In the next row of the example, we again receive data where one label has been omitted, so we do the same as before: we push the available right label onto the verification stack, and we push onto the reconstruction stack the information that another left label is missing and the corresponding right label.

In the next row of the example, we finally receive data with no label omissions. We use this data to pop from the reconstruction stack: from the received labels of vertices three and four, we reconstruct the label of vertex two. Popping from the reconstruction stack then tells us that we need to combine that reconstructed label with that of vertex five (the label of vertex five was stored on the reconstruction stack explicitly, so we can simply use it). Popping form the reconstruction stack again tells us to combine the result (which is the label of vertex 1) needs to be combined with that of vertex eight (again, handily part of the just-popped data). Popping again notifies us that the stack is empty. We still combine the labels to reconstruct a new label. Then we check whether this final reconstructed label is equal to the currently reconstructed label. If it is, then we have successfully verified all the data received so far. If it is not, we were fed garbage and we reject the data stream.

To make it absolutely clear: verification works whether you understand what is going on or you don't, all you have to do is follow the rules. The drawings show a lot of context that isn't even explicitly stored in the implementation: whenever the drawing says L(7), the computer only stores the bytes making up some label. It never explicitly stores that this label is that of vertex seven. Correct stack management ensures that the right labels are compared against the right reconstructions automoatically. These numbers help to understand what is going on, but computers thankfully do not require understanding.

This example has shown only left-label omission. The next and final example shows more flexible label omissions: both labels being omitted, or even only a right label being omitted (which can happen, because the rules for slice streams ensure that certain labels are present even if k-grouping would usually cause omission).

As before, the pink underline denotes the requested slice.

In the second step, we read no data at all, because both labels are omitted. Hence, we push onto the reconstruction stack the information that both a left and a right label need to be reconstructed (and while the drawing lightly says which to which vertices these labels correspond, that information need not actually be stored on the stack). Same for the third step.

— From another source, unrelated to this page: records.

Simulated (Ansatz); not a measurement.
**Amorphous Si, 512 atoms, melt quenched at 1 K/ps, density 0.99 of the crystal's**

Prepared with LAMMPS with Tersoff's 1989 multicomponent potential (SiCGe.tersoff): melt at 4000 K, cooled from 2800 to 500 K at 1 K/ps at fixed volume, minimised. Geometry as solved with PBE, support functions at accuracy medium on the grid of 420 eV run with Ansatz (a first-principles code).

In the next step, we receive the chunk data for vertex three (i.e., chunk zero). This allows us to reconstruct a label. We pop from the reconstruction stack, but with only a single avaiable label, we cannot reconstructing things. So we simply fill in the label we just reconstructed as the left label, and re-push this incomplete verification step onto the reconstruction stack.

Then, after receiving the chunk data for vertex four, we can reconstruct the label of vertex four. We pop fromt he reconstruction stack, and receive a partial reconstruction step with only a single label missing. So we combine the available label with the label we just reconstructed (the latter in the right position, because the information we popped from the reconstruction stack told us that a right label was missing), and thus reconstruct the label for vertex two. We pop from the reconstruction stack again, see that both labels are missing again, so we push onto the reconstruction stack the newly reconstructed label, plus the information that the right label is missing.

And in this manner, verification proceeds. Whenever you get data with omissions, you simply push to the reconstruction stack. Whenever you get data without omissions, you reconstruct a label, and then keep popping from the reconstruction stack to reconstruct as many more labels as possible. Either this stops at some point because you pop a “both-labels-are-missing” marker, in which case you replace it with a “only-the-right-label-is-still-missing” marker by filling in the final reconstructed label. Or this process stops because you empty the reconstruction stack, in which case you check for equality against the currently reconstructed label.

Note that I glossed over any correctness arguments. In particular, this algorithm would not be correct if label omissions could follow arbitrary patterns. But it does work for arbitrary left-label omissions and for omitting-everything-except-for-slice-boundaries-within-the-k-lowest-layer omissions. Yay. (Proof of yay is left as an exercise to the reader).